Why Buying Preloved gives a Bigger Buzz.


Today's news that Vinted has made a profit for the first time, reflects the booming resale market with an estimated 74% of global consumers shopping resale. Mobile apps have made buying used products as easy as buying new ones, leading to an explosion of vintage and secondhand retailing. In 2022, Vinted had approximately 65 million users worldwide (1) and it is estimated that the UK’s current £5.3 billion fashion resale market will have grown by nearly 70 per cent to £8.9 billion by 2026 (2). This rise is considered to be reflective of the move towards collaborative consumption and a sharing economy, with Gen Z and their demand for sustainability leading the way (3). The merits of buying secondhand are obvious and universally advantageous. But what if there was another benefit? One slightly more personal? We all know of the feel-good dopamine hit that comes with a non-essential purchase. What if the dopamine reward is greater when buying from resale than from the high street? This post examines the brain's reward processes associated with gambling and applies them to shopping resale. Along with the obvious consumer wins of sustainability and spending less, could this neurology help explain the rise of resale? Does buying second-hand literally give you more bang for your buck?


Instant gratification is less rewarding

As consumers we are a nation demanding immediate gratification, described by Dr Anna Lembke in Dopamine Nation as transforming ‘the world from a place of scarcity to a place of overwhelming abundance’ (4). Catering to this desire for instant reward, high street shopping has traditionally focused on the availability of stock; all the colours in all of the sizes. So the customer gets exactly what they want when they want it. However, neurology studies suggest that humans may actually find this instant gratification less rewarding than when they have to wait.
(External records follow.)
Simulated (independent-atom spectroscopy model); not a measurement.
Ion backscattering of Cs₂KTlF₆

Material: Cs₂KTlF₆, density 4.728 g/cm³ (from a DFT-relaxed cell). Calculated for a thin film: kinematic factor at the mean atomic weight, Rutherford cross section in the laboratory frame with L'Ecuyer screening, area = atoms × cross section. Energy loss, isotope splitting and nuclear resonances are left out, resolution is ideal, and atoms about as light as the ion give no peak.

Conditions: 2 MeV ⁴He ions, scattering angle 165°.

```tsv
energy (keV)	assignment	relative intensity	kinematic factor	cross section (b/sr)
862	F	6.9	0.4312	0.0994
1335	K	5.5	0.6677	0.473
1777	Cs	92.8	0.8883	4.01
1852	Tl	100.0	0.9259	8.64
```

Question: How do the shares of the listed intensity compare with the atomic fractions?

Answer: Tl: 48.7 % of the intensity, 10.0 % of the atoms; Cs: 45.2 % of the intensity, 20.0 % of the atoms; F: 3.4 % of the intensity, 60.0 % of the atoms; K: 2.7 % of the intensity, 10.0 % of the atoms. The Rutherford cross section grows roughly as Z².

Other sources of dopamine are available

The Mechanisms of Reward Processing

Just as Ivan Pavlov’s dog salivated when the bell rang to signal food, conditioning means that when cued our brains release dopamine, the neurotransmitter involved in pleasure. Along with the dopamine hit when the reward is experienced, our brain's response to a learnt cue is a smaller ‘pre-hit’ of dopamine, in anticipation of this future reward. The purpose of the ‘pre-hit’ is to motivate us to seek the bigger hit (4). In the case of resale shopping, this cue could be just glimpsing the Vinted app on your phone or seeing an influencer showing off their # depophaul. Dopamine is released in anticipation of the big win - prompting you to seek that vintage Moschino piece - as well as when you actually score your jacket. It is this anticipation hit of dopamine that propels you to open the app and start searching.


Uncertain Rewards are More Attractive

The amount of dopamine released in this ‘pre-hit’ is suggested to reflect the chances of achieving the reward. Studies have shown that dopamine levels are highest when the chances of getting a reward are 50/50 rather than 100%. Furthermore, if a reward is given 25% or 75% of the time, while the dopamine release is higher than the guaranteed reward, it is still lower than the 50/50 chance, because it is more likely that you will (75%) or won’t (25%) receive the reward. Therefore, the higher the unpredictability, the greater the dopamine hit. Researchers theorise the unpredictability of the reward further increases the anticipation, therefore raising the dopamine release (5).


The Thrill of the Chase

In resale, the one-off nature - the innate scarcity - of an item, versus the abundance of high street stock creates this unpredictability of availability. The chances of finding a specific item, e.g., a suitable dress for a wedding or a longed-for Burberry Mac, are greatly reduced when you consider the odds of also finding one in your size. It could be argued, the capricious nature of shopping preloved means that the chances of gratification are more uncertain than shopping the high street, thereby prolonging anticipation and increasing the dopamine hit.


False Hope

However, in gambling, while the big win is rare, the random components of most games and the publicising of big winners let players believe that the chances of winning are a lot higher. While resale shoppers also know the likelihood of their ‘big win’ - finding that trophy item - is equally rare, it could be argued they feel the same misguided optimism in the randomness of preloved stock. Tales of friends ‘scoring’ vintage Mugler in a charity shop in Swindon, can only accentuate this belief. It could be suggested that this false hope - as with gambling - further enhances the anticipation, increasing the dopamine release (6).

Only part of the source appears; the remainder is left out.